DOD FINDS RAYTHEON'S ACQUISITION OF TEXAS INSTRUMENTS' DEFENSE SYSTEMS AND ELECTRONICS GROUP ACCEPTABLE, EXCEPT FOR ONE AREA
Deputy Secretary of Defense John P. White today advised the Antitrust Division of the Department of Justice that the proposed acquisition of Texas Instrument's defense business by Raytheon Company was acceptable to the Department of Defense except in one area.
In a letter to the Department of Justice, White stated DoD's conclusion that, "The acquisition would not adversely affect competition for Department of Defense purchases in any areas except certain programs relying upon Monolithic Microwave Integrated Circuits (MMICS). We believe that a divestiture in this area is required to ensure that our requirements for effective competition will be met." White noted that the consent agreement between DoJ and the companies resolves DoD's concerns.
The DoD reached its decision after a comprehensive review of the transaction and its effect on defense programs. The Department carefully examined ongoing and anticipated programs, as well as markets, where these two companies compete. The Department also examined vertical relationships affected by this transaction.
The Department's review reflects the priority it places on maintaining competition for DoD purchases, and it also demonstrates the Department's continued support for the restructuring of the defense industry. During the review, DoD staff worked closely with the staff of DoJ's Antitrust Division. In his letter, White praised the cooperation between the two agencies.
A copy of Deputy Secretary White's letter is attached.

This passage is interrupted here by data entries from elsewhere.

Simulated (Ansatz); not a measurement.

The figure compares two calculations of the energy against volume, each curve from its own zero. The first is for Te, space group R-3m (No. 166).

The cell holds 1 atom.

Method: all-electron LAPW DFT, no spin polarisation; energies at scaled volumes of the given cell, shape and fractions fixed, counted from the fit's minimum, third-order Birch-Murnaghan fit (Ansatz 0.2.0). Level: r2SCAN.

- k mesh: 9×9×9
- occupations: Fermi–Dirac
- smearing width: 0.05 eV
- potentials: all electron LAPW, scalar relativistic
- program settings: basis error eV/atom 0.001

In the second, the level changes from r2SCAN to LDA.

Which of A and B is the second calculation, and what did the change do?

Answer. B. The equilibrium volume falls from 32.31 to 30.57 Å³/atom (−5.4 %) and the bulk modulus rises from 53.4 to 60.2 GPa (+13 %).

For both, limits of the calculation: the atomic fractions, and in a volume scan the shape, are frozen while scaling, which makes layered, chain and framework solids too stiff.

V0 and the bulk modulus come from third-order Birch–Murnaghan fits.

DEPUTY SECRETARY OF DEFENSE
1010 DEFENSE PENTAGON
WASHINGTON, DC 20301-1010
- Mr. Joel I. Klein, Esq.
- Acting Assistant Attorney General
- Antitrust Division
- 950 Pennsylvania Avenue, NW
- Washington, DC 20530
Dear Mr. Klein:
The Department of Defense has completed a comprehensive review of the proposed acquisition of Texas Instruments Defense Systems and Electronics Group by Raytheon Company. During our review, we carefully examined ongoing and future programs of the Department in which the two companies compete or can be expected to compete. We also examined the markets in which these two companies are, or are likely to be, defense suppliers, as well as the vertical relationship involving these two and other firms.
We concluded that the acquisition would not adversely affect competition for Department of Defense purchases in any area except certain ongoing programs relying upon monolithic Microwave Integrated Circuits (MMICs). We were also concerned about the effect of the acquisition on future related competitions. Based on our analysis, we believe that a divestiture in this area is required to ensure that our requirements for effective competition will be met. The consent agreement resolves these concerns.
I sincerely appreciate the cooperation that has taken place between the Department of Justice and the Department of Defense during our respective assessments of this transaction. This has been one of the Department's most complex reviews and could not have been accomplished in this period of time or with this level of scrutiny without the outstanding cooperation between our respective staffs. From my point of view, the public interest was wellserved by their efforts.